The world's oldest stone tools have been discovered, scientists report. The tools include sharp-edged flakes, hammers and anvils. They were unearthed from the shores of Lake Turkana in Kenya, and date to 3.3 million years ago.
They are 700,000 years older than any tools found before, even pre-dating the earliest humans in the Homo genus.
The find, reported in Nature, suggests that more ancient species, such as Australopithecus afarensis or Kenyanthropus platyops, may have been more sophisticated than was thought. "They are significantly earlier than anything that has been found previously," said Dr Nick Taylor, from the National Center of Scientific Research (CNRS) in France and the University of Leiden in the Netherlands. "It's really quite astonishing to think what separates the previous oldest site and this site is 700,000 years of time. It's monumental."

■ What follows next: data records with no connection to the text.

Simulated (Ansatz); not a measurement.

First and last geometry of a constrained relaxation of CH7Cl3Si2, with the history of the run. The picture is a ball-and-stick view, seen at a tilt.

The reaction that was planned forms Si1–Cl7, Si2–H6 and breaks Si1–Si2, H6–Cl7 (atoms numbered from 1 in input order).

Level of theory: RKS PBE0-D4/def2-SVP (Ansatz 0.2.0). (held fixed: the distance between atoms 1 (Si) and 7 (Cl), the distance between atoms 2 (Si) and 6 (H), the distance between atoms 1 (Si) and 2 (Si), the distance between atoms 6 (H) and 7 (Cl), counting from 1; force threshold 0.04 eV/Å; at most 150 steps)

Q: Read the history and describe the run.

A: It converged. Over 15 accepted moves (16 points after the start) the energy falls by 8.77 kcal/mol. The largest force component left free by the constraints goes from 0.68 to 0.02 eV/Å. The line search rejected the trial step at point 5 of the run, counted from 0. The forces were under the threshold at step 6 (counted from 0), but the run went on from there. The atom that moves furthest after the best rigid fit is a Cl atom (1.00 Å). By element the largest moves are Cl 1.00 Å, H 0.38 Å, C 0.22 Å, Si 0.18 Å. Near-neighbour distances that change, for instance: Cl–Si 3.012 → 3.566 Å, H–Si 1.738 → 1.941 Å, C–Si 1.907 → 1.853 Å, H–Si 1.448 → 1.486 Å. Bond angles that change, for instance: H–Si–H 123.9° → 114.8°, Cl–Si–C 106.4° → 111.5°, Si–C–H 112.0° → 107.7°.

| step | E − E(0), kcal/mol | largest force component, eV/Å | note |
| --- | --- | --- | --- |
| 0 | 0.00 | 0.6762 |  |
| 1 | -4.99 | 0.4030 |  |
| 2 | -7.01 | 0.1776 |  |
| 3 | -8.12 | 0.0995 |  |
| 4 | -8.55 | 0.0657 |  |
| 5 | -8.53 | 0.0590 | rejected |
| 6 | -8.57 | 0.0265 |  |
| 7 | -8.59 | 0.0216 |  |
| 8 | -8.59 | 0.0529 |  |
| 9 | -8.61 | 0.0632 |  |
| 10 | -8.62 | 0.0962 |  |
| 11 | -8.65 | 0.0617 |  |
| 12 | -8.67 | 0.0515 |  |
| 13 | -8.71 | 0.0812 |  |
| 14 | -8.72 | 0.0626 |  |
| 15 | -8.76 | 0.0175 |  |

This stone tool is known as a core - flakes, used for cutting, are sheared away from its edges The first tools from the site, which is called Lomekwi 3, were discovered in 2011. They were spotted after researchers took a wrong turn as they walked through the hot, dry Kenyan landscape.
By the end of 2012, a total of 149 tools had been found, and another field trip in 2014 has unearthed more still. They include sharp flakes of stone, sheared off from larger rocks, which were most likely used for cutting. Hammers and anvils were also excavated, some of which were huge in size. "The very largest one we have weighs 15kg, which is massive," Dr Taylor told BBC News. "On this piece, it doesn't show the signs of actually having been flaked to produce other artifacts... rather, it was probably used as an anvil. "It probably rested in the soil and the other cobbles brought to the site, which were intended to be smashed apart to make tools, were struck against this large anvil."
Until this discovery, the oldest examples of this technology were the Oldowan tools from Tanzania, which date to about 2.6 million years ago. The researchers say the 700,000-year time difference reveals how manufacturing methods and use changed over time, growing more advanced.
Other finds, such as animal bones found in Ethiopia with cut marks that date to 3.39 million years ago, also suggest tool use began before H. habilis. Scientists now believe the 3.3-million-year-old implements were crafted by another, more primitive species
Dr Taylor said: "There are a number of possible candidates at present. "There was a hominin called Kenyanthropus platyops, which has been found very close to where the Lomekwi 3 tools are being excavated. And that hominin was around at the time the tools were being made. "More widely in the East African region there is another hominin, Australopithecus afarensis, which is famously known from the fossil Lucy, which is another candidate."
Australopithecus afarensis is a primitive species with both human and ape-like features Neither of these species was assumed to be particularly intelligent - they had both human and ape-like features, with relatively small brains.
However the tools suggest they may have been smarter than assumed.
Dr Ignacio de la Torre, from University College London's Institute of Archaeology, described this as "a game-changing" find. "It's the most important discovery in the last 50 years," he told BBC News. "It suggests that species like Australopithecus might have been intelligent enough to make stone tools - that they had the cognitive and manipulative abilities to carry tasks like this out."